Rules > Willpower

Why guardrails are necessary on the road to fulfillment

👋 Hello to the 589 motivated, curious and disciplined readers receiving today's newsletter. I appreciate you all. This week, I'm excited. As the seasons change here in North Carolina, there's something in that cool October air that's got me primed for a change, too—for improvement. I'm fired up and aiming to get myself into excellent physical shape before the year is through. But I want to do so in a way that is sustainable. So this week, I’m trying to learn from the best when it comes to rules and discipline. I hope you’ll join me.

đź’ˇ The big idea

Okay. Here's the pattern. Tell me if it's familiar to you.

You get fired up about something related to your fitness or health. Maybe you watched or read something that got you excited or you heard from a friend who's having some success and you think "yes, I NEED to do this."

Maybe it's running.
Maybe it's going low-carb.
Maybe it's lifting weights.

It doesn't matter, really, because the pattern is often the same, and it looks something like this: 

It's a pattern that I'm embarrassed to say I'm intimately familiar with. If I'm honest, it might even be fair to say it's my modus operandi—when it comes to my diet, at least.

I always start off with the best intentions. I buy all the books. Gotta have those books—especially the cookbooks.  I commit to it. And then I do it. I go cold turkey on the carbs or the sugar or the alcohol—whatever it happens to be. And I tend to do pretty well. I'm actually kind of decent at suffering as I've written before. I can make it stick—sometimes for surprisingly long periods.

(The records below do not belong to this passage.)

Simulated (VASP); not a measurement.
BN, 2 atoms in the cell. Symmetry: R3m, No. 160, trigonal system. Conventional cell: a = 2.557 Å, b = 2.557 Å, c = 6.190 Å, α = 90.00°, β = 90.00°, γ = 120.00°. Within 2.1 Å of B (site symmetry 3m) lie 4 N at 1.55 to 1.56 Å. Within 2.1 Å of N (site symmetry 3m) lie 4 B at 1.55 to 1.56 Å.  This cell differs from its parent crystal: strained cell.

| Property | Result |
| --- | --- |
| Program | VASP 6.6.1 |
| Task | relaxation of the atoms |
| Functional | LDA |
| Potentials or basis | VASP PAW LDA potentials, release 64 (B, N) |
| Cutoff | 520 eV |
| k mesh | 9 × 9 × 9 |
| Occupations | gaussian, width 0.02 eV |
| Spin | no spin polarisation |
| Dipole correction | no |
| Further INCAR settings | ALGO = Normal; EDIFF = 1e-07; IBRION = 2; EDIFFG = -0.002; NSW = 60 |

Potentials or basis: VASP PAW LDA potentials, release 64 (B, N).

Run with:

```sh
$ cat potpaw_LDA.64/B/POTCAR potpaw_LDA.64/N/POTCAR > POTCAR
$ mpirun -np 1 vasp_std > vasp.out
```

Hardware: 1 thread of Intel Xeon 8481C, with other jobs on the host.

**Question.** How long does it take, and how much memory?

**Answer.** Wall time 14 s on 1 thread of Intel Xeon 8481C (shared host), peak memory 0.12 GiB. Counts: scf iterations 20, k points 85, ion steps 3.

But then, ever so slowly but ever so surely, the offending foods (or drinks or behaviors) start finding their way back in. Just one handful of cereal when I'm preparing the kids' breakfast. Just a breadstick or two at the Italian restaurant. And then... larger cracks begin to appear in the dam. Okay fine, I can do a sandwich if that's what everyone else is doing. I mean, I don't want to be difficult!

And surprisingly quickly, I am completely off the rails. And when I go off the rails. I go way off. My brain sees it as black and white. Once the levee has broken, then I might as well go all in. Sure, I'll do dessert. A handful of cereal? Why not a bowl? Make that two.

Clues & rules

Maybe you're like me. And maybe you're left wondering how we can break this pattern and achieve something more sustainable. I wish the rest of this article was a step-by-step guide to doing exactly that. And I wish I could triumphantly declare that I have finally figured out the secrets to sticking with any diet or exercise program—or any other habit that we're trying to cultivate for that matter.

I wish that. But sadly, I don't have all the answers.  I do, however, have clues. And one of the main clues I have is that relying on good intentions and willpower is not enough. They do not work—at least over the long run.

What does work? Rules. Lines in the sand that we create for ourselves that are non-negotiable.

In fact, as I look around and see people in all areas of life having success in one form or another, there is one consistency: Rules.

Let me give you three examples.

#1 — Chris S. Cornell weighed 278 lbs and struggled endlessly with ineffective "calorie-counting" diets. He simply couldn't lose the weight. Then he found low-carb/keto. He lost over 80 lbs. Most impressively, he's kept it off. Now, at 57, he is the model of physical health. Just follow him on Twitter to see the amazing feats of strength he's pulling off on a daily basis. How has he sustained this? Rules. Chris has different sets of rules that govern his actions—from nutrition to fitness. Below is an example.

#2 — Jocko Willink is a retired Navy SEAL, author of NY Times-bestselling books, and a successful podcast host. His motto is "Discipline Equals Freedom." Jocko lives his life by many rules but one that is critical to his success in everything from business to fitness is how he starts his day. Jocko wakes up every day by 4:30 am. It's a non-negotiable rule. He's religious about it and to hold himself accountable, he shares a picture of his watch every morning on social media.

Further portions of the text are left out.